This trio pitched to a 2.56 ERA in 61.2 innings. They were workhorses in the bullpen, with 50 appearances between them (only Tanner Scott pitched in more games than Lakins’ 22). They were innings-eaters, the guys Brandon Hyde turned to when Wade LeBlanc’s reserves were spent after four innings or when Asher Wojciechowski allowed one four-bagger too many his second time through the lineup. They led the team, so to speak, in saves with a combined nine.
They took very different paths to the Orioles roster. A twenty-fifth rounder, Sulser kicked around for six years in the minors before the introduction of data resulted in a spike in his strikeout rate and a major league debut at age 30 for the Rays in 2019. Onetime top prospect Lakins, a converted starter, posted a 3.86 ERA and a 17.7% strikeout rate in 16 games for Boston before getting traded to, and quickly waived by, the Cubs. 35-year-old journeyman César Valdez made his major-league debut in 2010, spent 2012-15 in the Mexican League, returned to MLB with Houston in 2016, was back pitching in Mexico in 2018-19, then signed a minor league deal with the Orioles in January, and joined the big-league club on August 29th.
Though they played a similar role for the Orioles in 2020, all three profile differently as pitchers. Sulser is fastball-first, his rising 94-mph heater playing off of a diving changeup. Lakins has a four-pitch mix: a cutter, a four-seam fastball, a looping curveball, and a changeup. Valdez’s best pitch is the “dead fish,” a changeup with 8.5 inches more drop than average according to Statcast, and his fastball tops out at 86 mph.
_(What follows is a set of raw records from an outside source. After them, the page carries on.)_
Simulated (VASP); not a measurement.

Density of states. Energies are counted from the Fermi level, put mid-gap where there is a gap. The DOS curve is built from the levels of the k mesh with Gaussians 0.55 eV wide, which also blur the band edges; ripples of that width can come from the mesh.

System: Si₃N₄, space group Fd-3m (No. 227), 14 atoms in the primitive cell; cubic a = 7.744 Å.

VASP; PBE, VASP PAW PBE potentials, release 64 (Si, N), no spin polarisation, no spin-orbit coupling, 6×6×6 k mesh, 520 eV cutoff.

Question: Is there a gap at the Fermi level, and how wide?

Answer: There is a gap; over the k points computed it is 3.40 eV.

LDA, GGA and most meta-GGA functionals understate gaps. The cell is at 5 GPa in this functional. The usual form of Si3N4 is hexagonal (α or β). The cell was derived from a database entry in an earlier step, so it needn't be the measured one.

Although Sulser had the spottiest season of the three, the Orioles have reason to stay interested in him. Enamored with Sulser’s stuff, Hyde handed him the closer’s job in July, but a month later Sulser was 1-4 with a 4.70 ERA, and Hyde found himself forced to use him earlier and earlier. Sulser’s problem—unlike Orioles bullpen arms of 2019—wasn’t the home run (he and Lakins had an 0.8 and 0.7 HR/9 rate between them). It was walks: Sulser averaged a team-worst 6.8 free passes a game. This gave him an unfortunately high 1.50 WHIP and 1.12 SO/W ratio. And yet, if Sulser could cut down on the walks, he’d be tantalizing, as his peripherals suggest. Sulser is in the top 74th percentile in exit velocity, top 84th in hard hit percentage, top 80th in barrel percentage, 79th in fastball spin, and 74th in whiff rate. Sulser’s stuff challenges hitters—if he can locate it.
Lakins was the reverse of Sulser in two ways: he got more high-leverage looks as the season went on (though only five of his 22 appearances came in the eighth inning or later), and his results seem to have been better than the actual stuff suggests. For instance, a 2.81 ERA looks a lot more impressive than a 4.01 FIP. An adjusted earned run average of 163 was good, yet his 1.481 WHIP was high. He has a high fastball and curveball spin rate, but was in the bottom 20th percentile for pitchers in exit velocity, barrel rate, and hard-hit rate (meaning he was hit hard). He averaged 8.8 strikeouts per nine innings, but his swing-and-miss rate also hovered in the bottom fifth of MLB pitchers. What to make of this? Small sample size weirdness is my best guess.
Then there is the fascinating Valdez, who made only nine appearances for the Orioles down the stretch, but certainly made the most of them. Hyde certainly seems to have been stretching Valdez out for the closer role: in eight of nine appearances, Valdez pitched through the ninth inning or later, including one-inning stints to close out the game in his last four appearances. Valdez pitched great in his limited time in this role: he had a 1.26 ERA with just seven hits, three walks, and 12 strikeouts in 14.1 innings. His WHIP was 0.698, his ERA+ a ridiculous 368. Opponents batted .143 against him to go with a comical 2.6% barrel rate. Nobody could hit the dead fish. This arrangement seems unlikely to continue in 2021, though, given Valdez’s history: he has a career 6.23 ERA in the majors, and in his last two long MLB stints, 2010 and 2017, opponents hit .337 and .320 off him. The dead fish does seem pretty hittable if hitters were often exposed to it. On the other hand, as Joe Trezza has pointed out, Valdez—quite unusually—switches arm angles constantly, giving hitters lots of looks. This might allow him to compensate for his lack of velocity.
The Orioles made a lot of improvements in 2020, especially on the pitching side, where their club ERA dropped by more than a full run, and especially in the bullpen, which went from the worst in the MLB in 2019 to one of baseball’s 10 best. Yet one goal Brandon Hyde set for his team this season that they absolutely, flat-out failed to meet was carving out consistent roles in the bullpen. On August 1st, after a Cole Sulser save that seemed to augur a permanent closing role, Brandon Hyde felt optimistic. “If guys are getting people out, they are going to pitch in big spots. I am just looking for some consistency,” Hyde said.
It didn’t work out that way, with key pieces like Hunter Harvey and Tanner Scott troubled by injury and inconsistency, and the Sulser/Lakins/Valdez trio too infrequently successful in the ninth to lock down a permanent job. Nevertheless, there was enough good news here that we should see more of them come next spring.